Wind data shows that as of July 2, the scale and net asset value of semiconductor-themed ETFs have both increased this year, with scale growing by nearly 75 billion yuan and the net asset value growth rate of 30 products exceeding 110%. Specifically, the total scale of ETFs linked to the semiconductor materials and equipment index is 88.16B yuan, with an increase of nearly 75 billion yuan year-to-date; among them, the scale increase brought by net inflow from subscriptions is 36.49B yuan, and the scale increase brought by changes in net asset value is 38.23B yuan. The total scale of ETFs linked to the Sci-Tech Innovation Board semiconductor materials and equipment index is 35.61B yuan, with an increase of 30.75B yuan year-to-date, net inflow from subscriptions bringing 17.29B yuan and net asset value changes bringing 13.47B yuan. Overall, the year-to-date scale growth of multiple semiconductor-themed ETFs in the market mainly comes from net purchases by investors.
From the perspective of fund managers, leading fund companies have a significant advantage in overall ETF scale, with high market concentration. Guotai Fund, HFT Fund, Yongying Fund, Tianhong Fund, and Boshi Fund all saw their ETF scale increase by over 10 billion yuan year-to-date; among them, Guotai Fund topped the list with an increase of 87.13B yuan, and HFT Fund ranked second with an increase of 41.68B yuan.

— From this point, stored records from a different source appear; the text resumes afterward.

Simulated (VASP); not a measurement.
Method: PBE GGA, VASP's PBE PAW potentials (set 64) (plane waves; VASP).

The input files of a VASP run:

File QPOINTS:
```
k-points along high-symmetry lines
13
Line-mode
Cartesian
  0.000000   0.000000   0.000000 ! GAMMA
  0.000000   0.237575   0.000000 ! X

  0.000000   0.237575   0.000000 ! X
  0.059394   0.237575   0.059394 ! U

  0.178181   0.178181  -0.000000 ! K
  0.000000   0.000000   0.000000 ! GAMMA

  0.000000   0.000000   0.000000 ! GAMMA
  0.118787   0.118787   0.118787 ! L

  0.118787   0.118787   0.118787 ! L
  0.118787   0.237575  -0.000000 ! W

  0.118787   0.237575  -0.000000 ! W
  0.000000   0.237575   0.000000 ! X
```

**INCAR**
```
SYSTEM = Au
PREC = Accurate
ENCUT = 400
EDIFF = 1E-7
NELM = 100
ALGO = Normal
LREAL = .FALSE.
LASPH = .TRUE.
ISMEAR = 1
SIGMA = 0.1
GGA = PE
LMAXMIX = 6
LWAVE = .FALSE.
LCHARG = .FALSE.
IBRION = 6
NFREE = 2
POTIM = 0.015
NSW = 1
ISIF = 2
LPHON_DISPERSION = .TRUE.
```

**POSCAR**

He Mingxiao, fund manager of Harvest Frontier Innovation Fund, told a reporter from Securities Daily that since the beginning of this year, sector differentiation in the A-share market has been evident, with "hard technology" leading the gains. Sectors such as communications, electronics, and semiconductors have significantly outperformed software and application sectors. This round of structural market movement mainly stems from three major industry changes: first, changes in the AI paradigm have driven demand growth; second, the supply-demand gap has triggered a "price increase" wave, with limited supply coupled with demand explosion leading to widespread and substantial price increases in upstream materials such as memory and optical fiber cables; third, domestic AI investment demand is strong, and technological breakthroughs have been observed on the supply side.
In addition to the semiconductor track, the innovative drug sector has also attracted capital inflows this year. Data shows that as of now, the total scale of ETFs linked to the innovative drug index is 32.28B yuan, an increase of 10.89B yuan year-to-date; the total scale of ETFs linked to the Sci-Tech Innovation Board innovative drug index is 3.78B yuan, an increase of 2.65B yuan year-to-date.
A relevant business director of Guotai Fund told a reporter from Securities Daily that the valuation of domestic innovative drugs deviates significantly from the international market, and there is a demand for capital to cover short positions and go long. In particular, as an innovative product, Sci-Tech Innovation Board innovative drugs have strong price elasticity and sustainability. Currently, the style and sector rotation of the A-share market have fluctuated compared to before, and high-risk appetite funds may shift to sectors with good long-term fundamentals. For example, the fundamentals of the innovative drug industry are sound, and the market is expected to emerge from the emotional trough, returning to the technological attributes of innovative assets and the "going global" pricing logic. In addition, as the interim report season for A-share companies approaches, the sector is expected to continue to oscillate upward under solid performance guidance, driving a performance-driven market.